The Bucs scored one in the first when Andrew McCutchen walked and Pedro Alvarez singled with two outs. Garrett Jones then hit a grounder between first and second, and McCutchen came around to score. Alvarez and Jones moved up to third and second, respectively, thanks to a bad throw from Giancarlo Stanton, but Clint Barmes lined out to end the rally.
The Pirates gave one back in the bottom of the inning, on an RBI double by Hanley Ramirez, but Correia was bailed out when Stanton hit a ball a million miles an hour right at Barmes, who tossed the ball to Neil Walker to double Ramirez off second. In the second, Correia gave up a triple to Emilio Bonifacio, but only needed two pitches to get groundouts from John Buck and Josh Johnson to retire the side.

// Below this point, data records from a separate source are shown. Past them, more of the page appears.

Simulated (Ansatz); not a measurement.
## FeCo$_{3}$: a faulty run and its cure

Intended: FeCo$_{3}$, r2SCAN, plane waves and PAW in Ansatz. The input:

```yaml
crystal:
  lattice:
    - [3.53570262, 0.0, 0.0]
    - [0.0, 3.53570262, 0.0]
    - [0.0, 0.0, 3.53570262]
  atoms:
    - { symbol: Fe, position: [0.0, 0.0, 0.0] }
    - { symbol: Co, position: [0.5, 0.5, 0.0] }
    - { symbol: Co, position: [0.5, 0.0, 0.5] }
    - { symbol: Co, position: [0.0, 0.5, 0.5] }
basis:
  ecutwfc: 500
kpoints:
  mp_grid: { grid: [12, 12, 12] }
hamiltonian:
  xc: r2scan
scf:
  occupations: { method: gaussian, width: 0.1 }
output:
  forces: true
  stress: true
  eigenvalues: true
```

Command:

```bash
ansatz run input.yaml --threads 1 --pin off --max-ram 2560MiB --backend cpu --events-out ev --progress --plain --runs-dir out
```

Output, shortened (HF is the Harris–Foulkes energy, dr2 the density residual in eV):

it wasn't until the fourth that things got bad. Stanton started the inning with a walk. Then there were singles by Greg Dobbs and Bonifacio to load the bases. Then Buck plated two runs with a single. Then, after a sacrifice bunt and an intentional walk, Omar Infante knocked in two runs with a groundball single, and Ramirez doubled again, narrowly missing a homer but driving in Jose Reyes. Jose Tabata and Walker gunned down Infante at the plate, and Chris Resop came in and struck out Logan Morrison, but the damage had already been done. Michael McKenry hit his second homer of the season in the seventh, but Johnson and the Fish still swam to victory.
By the way, Pat has a short piece advocating removing Correia from the rotation. I'm sure it won't surprise anyone that I agree -- Correia wasn't a particularly good option even before this season, and now he has 14 strikeouts, 15 walks and five homers allowed in 40 innings.
But if you don't want to read more negativity from Bucs Dugout, forget about Correia and focus on Brad Lincoln. Erik Bedard is supposed to return on Wednesday, which would bump Lincoln from the rotation. I'm not sure about Lincoln's viability as a starter in the long term, but there's no time like the present for the Pirates to see exactly what they have. Lincoln, James McDonald and Jason Grilli are arguably the Pirates who have done the most to improve their stock this season. The Bucs should go ahead and give Lincoln a shot and see what he does with it. With the depth the Pirates now have at Class AAA, Correia is almost completely superfluous, but if the Pirates wanted to keep him in the team, they could use him out of the bullpen.